The next day, Friday, February 8, we flew from Addis Ababa to Gondar (a distance of about 700 km), a city in the northern portion of Ethiopia. Although Addis is Ethiopia’s capital, we found out that Gondar was the original capital of the country. Gondar is called the “City of the Kings” because it was here that the monarchy lived and ruled. This area that we were in is also nearby where the source of the Nile River starts. It seems that there is much spiritual significance here – many ancient, ruling spirits. Brother Jemal had a contact in this area so arrangements had been made for meetings over the course of this weekend.

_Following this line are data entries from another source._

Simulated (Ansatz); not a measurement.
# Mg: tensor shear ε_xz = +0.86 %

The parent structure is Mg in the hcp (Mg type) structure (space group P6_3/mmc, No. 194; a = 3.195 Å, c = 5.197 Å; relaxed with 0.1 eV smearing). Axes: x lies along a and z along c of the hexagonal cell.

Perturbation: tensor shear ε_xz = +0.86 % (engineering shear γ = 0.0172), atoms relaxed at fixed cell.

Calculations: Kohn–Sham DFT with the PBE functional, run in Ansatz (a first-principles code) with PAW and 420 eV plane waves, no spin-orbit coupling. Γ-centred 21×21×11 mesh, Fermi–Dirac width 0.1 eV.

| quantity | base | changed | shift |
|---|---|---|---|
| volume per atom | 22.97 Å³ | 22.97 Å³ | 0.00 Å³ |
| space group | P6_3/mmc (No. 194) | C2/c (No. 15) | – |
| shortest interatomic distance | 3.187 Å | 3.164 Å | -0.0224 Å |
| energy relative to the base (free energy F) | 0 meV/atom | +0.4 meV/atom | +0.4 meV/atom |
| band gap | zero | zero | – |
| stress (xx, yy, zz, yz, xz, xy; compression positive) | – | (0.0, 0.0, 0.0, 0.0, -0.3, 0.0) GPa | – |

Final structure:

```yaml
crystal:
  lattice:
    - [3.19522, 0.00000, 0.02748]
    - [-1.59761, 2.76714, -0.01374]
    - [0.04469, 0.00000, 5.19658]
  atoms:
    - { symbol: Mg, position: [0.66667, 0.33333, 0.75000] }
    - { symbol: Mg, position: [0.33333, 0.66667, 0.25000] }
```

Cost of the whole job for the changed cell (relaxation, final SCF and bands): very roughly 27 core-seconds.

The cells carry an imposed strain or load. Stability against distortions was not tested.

Gondar is home to several universities so most of the meetings we had were comprised of students. In the first meeting that we had there were about 150 young people/students. The message given by Dad Asbill was on God’s plan for our lives and the desire that God has in His heart to have a relationship with us. The following morning meeting was held with about a dozen men and a couple of their wives. These men are mostly leaders in their local churches. The meeting was split into two sessions; Barak shared the first session and Brother Tomas shared the second and both sessions dovetailed perfectly together. The teaching that was given was on God’s desire from the beginning to have sons. We know that how this process is to take place is found in the pattern of the Tabernacle so the teaching included an overview of that. Each one attending the meeting was given an Amharic Pattern and at the end of that session, dad told them that we would be happy to return if they would like us to – to this a man in the back loudly replied, “YOU ARE WELCOME!!!” That evening we returned to this same church, a building with walls made out of some sort of block and concrete, a ceiling of corrugated sheet metal, its door was like the door on a train car, and it had a dirt floor. There were only a few light bulbs to light the building, but can you imagine my surprise to step into this building that was packed full with people from front to back. The only seats left in the place were what they had saved for us in the very front row! This meeting was also made up of mostly students – about 300 of them! Dad Asbill shared the message that evening and it was on eternity and God’s plan for man from the beginning of time. Afterwards we talked with some of the young people and were able to pass out the books and booklets we had brought with us. You can really see the potential for these young people to grab hold of the Word for they have a hunger for the things of the Lord.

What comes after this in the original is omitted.